I saw this movie for the first time last night. My experience with the Afterdark Horrorfest series (AKA 8 Films to Die For) has been a mixed one. I’ve only seen a handful of them, but most of them could simply be described as mediocre. Some were slightly better or slightly worse, but they all hovered around that baseline.
That easily makes Lake Mungo the best of the series.
It’s a supremely unsettling movie. To me, there’s not a more chilling type of movie than a well-done ghost story. They make the hair stand up on the back of my neck. They turn every noise in the house into evidence of the supernatural. This film made me hit pause in the middle and close the door to a room visible from my chair; for all I knew, Alice Palmer was just sitting back there.

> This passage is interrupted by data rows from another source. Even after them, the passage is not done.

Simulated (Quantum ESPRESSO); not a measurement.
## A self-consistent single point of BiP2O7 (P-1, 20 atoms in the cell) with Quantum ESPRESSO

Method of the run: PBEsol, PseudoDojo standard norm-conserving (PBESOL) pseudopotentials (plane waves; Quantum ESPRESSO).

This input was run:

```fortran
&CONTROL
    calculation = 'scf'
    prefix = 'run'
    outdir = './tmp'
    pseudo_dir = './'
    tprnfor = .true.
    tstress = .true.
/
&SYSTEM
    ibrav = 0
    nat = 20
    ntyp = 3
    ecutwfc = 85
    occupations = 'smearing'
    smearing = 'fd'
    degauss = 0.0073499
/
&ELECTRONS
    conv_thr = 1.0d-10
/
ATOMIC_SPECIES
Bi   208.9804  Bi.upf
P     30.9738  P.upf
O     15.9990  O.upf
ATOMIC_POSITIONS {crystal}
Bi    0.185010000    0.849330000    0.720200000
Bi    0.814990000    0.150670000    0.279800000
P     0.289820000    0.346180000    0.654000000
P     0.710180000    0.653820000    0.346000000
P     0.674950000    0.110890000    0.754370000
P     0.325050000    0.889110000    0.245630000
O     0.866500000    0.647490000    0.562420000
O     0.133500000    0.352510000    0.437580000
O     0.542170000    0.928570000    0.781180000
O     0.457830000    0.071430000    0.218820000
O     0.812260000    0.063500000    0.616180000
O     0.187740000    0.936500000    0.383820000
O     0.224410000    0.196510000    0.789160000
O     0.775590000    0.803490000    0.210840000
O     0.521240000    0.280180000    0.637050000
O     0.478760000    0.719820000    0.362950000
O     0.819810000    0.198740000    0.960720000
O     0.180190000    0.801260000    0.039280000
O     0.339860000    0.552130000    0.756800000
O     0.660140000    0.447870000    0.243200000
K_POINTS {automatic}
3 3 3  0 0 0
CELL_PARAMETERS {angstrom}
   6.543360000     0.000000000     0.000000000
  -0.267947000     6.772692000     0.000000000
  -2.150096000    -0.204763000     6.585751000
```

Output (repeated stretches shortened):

The problem with a lot of ghost stories is that they feel the need to use jump scares to keep you interested. A figure can’t just be lurking in the shadows; it has to eventually lunge. It has to scare. Too much of that really takes me out of a movie.
That never really happens here. I kept waiting for Alice to lunge out of the darkness. I kept waiting for this to devolve into a jump-scare fest. But it never did. Alice kept to the shadows. Even the scary stuff was slow reveals; none of it was done in quick movements.
This was done in documentary style, which means we followed the family through it all. We saw the darkness with them, and we unraveled the mystery surrounding Alice’s final months with them. This style fit the film perfectly.
This is also a film that seems to have a high rewatchability factor. After it was over, I just wanted to start it again to catch all the things I missed the first time around. This was a great story with some terrifically creepy moments that will stick with me for a while. If you haven’t seen this yet, I highly suggest that you do.
Just make sure all visible doors are closed first.